BookmarkSubscribeRSS Feed
SMcelroy1287
Obsidian | Level 7

Hello All! 

I have two data sets one which contains all of my cases and looks similar to this: It contains if the outcome occurred and since these are all cases the outcome variable is always 1, the date on which the outcome occurred, the zip code, and then the propensity score(PS) calculated previously: (n=45,000 named CAL.PS_CASES1)
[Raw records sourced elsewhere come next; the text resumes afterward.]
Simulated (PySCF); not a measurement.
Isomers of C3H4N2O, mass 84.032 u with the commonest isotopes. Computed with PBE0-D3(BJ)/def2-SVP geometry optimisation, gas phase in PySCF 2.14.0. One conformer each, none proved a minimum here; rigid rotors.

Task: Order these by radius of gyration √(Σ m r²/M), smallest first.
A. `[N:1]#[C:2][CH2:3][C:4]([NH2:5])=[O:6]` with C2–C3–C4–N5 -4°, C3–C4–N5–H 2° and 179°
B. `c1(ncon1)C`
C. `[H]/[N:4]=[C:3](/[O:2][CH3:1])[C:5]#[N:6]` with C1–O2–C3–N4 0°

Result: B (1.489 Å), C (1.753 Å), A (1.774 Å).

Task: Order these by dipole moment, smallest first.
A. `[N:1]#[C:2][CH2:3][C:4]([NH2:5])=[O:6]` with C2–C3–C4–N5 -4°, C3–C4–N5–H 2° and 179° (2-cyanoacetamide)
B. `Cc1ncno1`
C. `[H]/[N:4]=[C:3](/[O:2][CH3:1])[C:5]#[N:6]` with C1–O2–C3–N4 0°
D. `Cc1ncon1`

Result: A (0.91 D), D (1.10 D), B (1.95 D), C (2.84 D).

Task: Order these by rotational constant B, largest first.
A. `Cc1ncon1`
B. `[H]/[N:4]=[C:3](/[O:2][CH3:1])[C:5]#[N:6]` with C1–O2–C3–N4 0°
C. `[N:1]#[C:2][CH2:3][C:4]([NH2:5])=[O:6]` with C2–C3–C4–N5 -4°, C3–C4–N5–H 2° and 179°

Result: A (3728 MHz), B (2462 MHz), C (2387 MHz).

OUTCOME  OUTCOME_DATE  ZIPCODE   PS         Id_t

1                        1/01/05               33333         .5680       32

1                       03/26/09              55555         .0337       6589

 

The second data set contains environmental data for each day by zipcode and also has a propensity score that was previously calculated. The data looks like this:

(n=1,530,000 named CAL.PS_CONT1 )

 

OUTCOME_DATE         ZIPCODE     PS    TEMP .... ...MEANNO2    Id_t

1/01/05                          33333           .0483       78             92                 1

1/01/05                           55555           .2569       85             72                 2

03/26/09                         55555          .7802        65             80                 3

 

I am trying to select the 4 closest propensity scores, from the environmental data, for each one of my cases and call them controls. These four controls matched on closest propensity scores must be in a range of plus or minus 30 days from the outcome date of the specific case. I am trying to use proc sql to select these controls. This is the start of my code... I do not know how to specify selecting 4 controls per case instead of just one. I also am not sure if I need a right join statement. Any help would be greatly appreciated. Thank you in advance!

 

PROC SQL;
create table PS_MATCH as
SELECT a.*,b.*,
ABS(A.OUTCOME_DATE-B.OUTCOME_DATE) AS ABSDATE

A.PS-B.PS AS PROP_SCORE,
ABS(CALCULATED PROP_SCORE) AS ABSPROP,
FROM CAL.PS_CASES1 AS A,
CAL.PS_CONT1 AS B
WHERE ABSDATE <= 30
GROUP BY ID_T;
QUIT;

13 REPLIES 13
Reeza
Super User

Can controls be used multiple times in a match? Essentially a greedy match algorithm.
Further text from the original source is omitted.